Blog
September 5, 2018

Three Recent MIT Graduates Focus on Improving Job Quality

Three MIT graduates from the class of 2018 are working to improve the quality of the jobs available to frontline employees in the U.S. Here's what these alumni told us about the work they’re doing — and why it’s so important.

Call it a sign of the times.

During a period of increasing concern about economic inequality and the proliferation of low-paying jobs in the U.S., several MIT graduates from the class of 2018 are working to improve job quality for low-wage workers. The Good Companies, Good Jobs Initiative at MIT Sloan caught up with Jenny Weissbourd (MIT Sloan MBA ’18), Tiffany Ferguson (MIT MCP ’18) and Paige Boehmcke (MIT Sloan MBA ’18) to find out about the work they’re doing now — and why they think it’s so important.

 

JENNY WEISSBOURD, THE ASPEN INSTITUTE
Jenny Weissbourd
is a Senior Project Manager in the Economic Opportunities Program at the Aspen Institute. In 2018, she earned an MBA from MIT Sloan and an MPA from Harvard Kennedy School of Government.

 

GOOD COMPANIES, GOOD JOBS INITIATIVE AT MIT SLOAN: What does your new job entail, and what particularly interests you about that work?

 

WEISSBOURD: The Aspen Institute’s Economic Opportunities Program (EOP) advances promising strategies, policies, and ideas to help low- and moderate-income Americans succeed in a changing economy. I’ve followed and admired EOP’s research on workforce strategies and business practices that support quality jobs for many years, so I’m very excited to directly contribute to this work and learn from leading thinkers in the field.
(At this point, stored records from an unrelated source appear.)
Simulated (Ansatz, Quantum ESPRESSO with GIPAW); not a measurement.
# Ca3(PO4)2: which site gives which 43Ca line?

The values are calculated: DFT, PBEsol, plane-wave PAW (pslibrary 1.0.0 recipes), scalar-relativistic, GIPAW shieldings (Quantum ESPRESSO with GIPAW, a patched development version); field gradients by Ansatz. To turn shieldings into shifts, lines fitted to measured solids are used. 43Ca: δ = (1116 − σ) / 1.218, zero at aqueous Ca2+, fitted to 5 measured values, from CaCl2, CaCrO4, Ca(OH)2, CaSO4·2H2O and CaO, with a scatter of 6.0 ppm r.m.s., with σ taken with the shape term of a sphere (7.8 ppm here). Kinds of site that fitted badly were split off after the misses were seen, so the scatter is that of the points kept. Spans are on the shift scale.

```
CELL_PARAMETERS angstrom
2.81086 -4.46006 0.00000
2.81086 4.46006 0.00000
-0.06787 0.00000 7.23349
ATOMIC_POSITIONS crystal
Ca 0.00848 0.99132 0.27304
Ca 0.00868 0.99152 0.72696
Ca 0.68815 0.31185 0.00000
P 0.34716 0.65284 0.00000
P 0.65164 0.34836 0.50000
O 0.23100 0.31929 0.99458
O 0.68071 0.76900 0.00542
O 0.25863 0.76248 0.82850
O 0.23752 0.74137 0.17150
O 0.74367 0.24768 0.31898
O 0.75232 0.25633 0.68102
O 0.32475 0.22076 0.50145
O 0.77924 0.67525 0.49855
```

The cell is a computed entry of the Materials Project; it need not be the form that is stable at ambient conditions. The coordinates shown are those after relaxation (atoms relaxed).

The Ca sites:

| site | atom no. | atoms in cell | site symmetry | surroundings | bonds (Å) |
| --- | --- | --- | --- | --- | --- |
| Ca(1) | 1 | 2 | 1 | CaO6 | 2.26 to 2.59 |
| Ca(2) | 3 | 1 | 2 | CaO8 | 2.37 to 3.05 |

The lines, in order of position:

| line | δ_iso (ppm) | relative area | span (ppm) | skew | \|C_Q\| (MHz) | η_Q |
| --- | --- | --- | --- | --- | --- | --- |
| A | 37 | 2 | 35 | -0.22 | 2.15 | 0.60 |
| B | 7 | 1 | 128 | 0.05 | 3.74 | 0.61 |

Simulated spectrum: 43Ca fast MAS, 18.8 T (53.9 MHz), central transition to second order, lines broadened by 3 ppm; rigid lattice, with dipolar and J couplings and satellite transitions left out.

In my first few months at the Institute, my primary charge is managing the Reimagine Retail program, which explores strategies to enhance job quality and improve mobility for retail workers. I’ll have the opportunity to work closely with retail employers, workforce practitioners, economic development and community development finance organizations, policy advocates, and public partners across the country who are testing new solutions. Over time, I’ll also be involved in several other EOP programs focused on connecting lower-income Americans to quality jobs, helping them build assets, and supporting microenterprise development and business ownership.

 

GOOD COMPANIES, GOOD JOBS INITIATIVE: Why do you think the topic of job quality is such an important one right now?

 

WEISSBOURD: A growing number of workers find themselves in low-wage jobs without benefits or prospects for advancement. Multiple factors have converged to erode job quality: economic transitions that expanded the service sector as manufacturing contracted, the decline of labor unions, shifts in politics and policy that reduced worker protections and supports, etc. The consequence is that millions of employed, hard-working Americans are stuck in a poverty trap, living with enormous instability. Recent research from the Federal Reserve shows that 41% of Americans don’t have enough savings or cash to cover a $400 emergency cost. The topic of job quality matters because strengthening jobs is one of the most effective levers to bring people out of poverty.

A second reason why the topic of job quality is so important right now is that there’s a growing body of evidence that investing in frontline workers can improve firm performance. Zeynep Ton at MIT Sloan, for one, convincingly argues that retail and service businesses that combine investment in people with operational excellence see a high return on their investment in the form of improved productivity and retention. This is a perfect moment to be bringing this data to firms facing increasing competitive pressures and tight labor markets. Plenty of business leaders want to do right by their workforce but have succumbed to short-term financial pressures. Now is the time to show them that in the long term, providing more stable jobs can help them attract and retain talent and improve financial performance.

 

GOOD COMPANIES, GOOD JOBS INITIATIVE: Did your experiences at MIT influence your thinking on this question?

 

WEISSBOURD: My experiences at MIT deeply influenced my thinking on this question. Taking courses in operations management — and particularly Zeynep Ton’s course on operations in the service industry — helped me articulate the business case for investing in workers. My finance courses helped me see how financial market dynamics pressure firms to prioritize short-term cost-cutting, particularly the reduction of labor costs through practices like subcontracting. At the same time, Gita Rao’s Impact Investing course and my experience on the workforce strategies team in MIT’s impact investing training program showed me how capital can be redirected to shift power to workers and disinvested communities. Data analytics and technology courses helped me think critically about the future of work, while Institute for Work & Employment Research courses like Paul Osterman’s seminar on labor market economics helped to place that narrative in its historical context.

Most importantly, I found generous mentors in Tom Kochan and Barbara Dyer of the Good Companies, Good Jobs Initiative, who spent many hours talking with me about labor history and levers to improve job quality. In the fall of 2017, I did an independent study with Tom and two of my classmates, Megan Larcom and Jeremy Avins, that I think about daily in my new job. That project emerged from a research project at MIT Sloan on worker voice, which showed that a growing number Americans want more voice at work, even as unions decline. As a follow-up to that research, we asked: What innovations are bubbling up on the margins of the traditional collective bargaining framework to rebuild worker voice and power in America? We researched diverse organizations from worker centers to digital organizing platforms to rating sites like Glassdoor. My conversations with these groups and with frontline workers led me to believe that despite all its challenges, the 21st century economy also presents new opportunities to advance economic justice.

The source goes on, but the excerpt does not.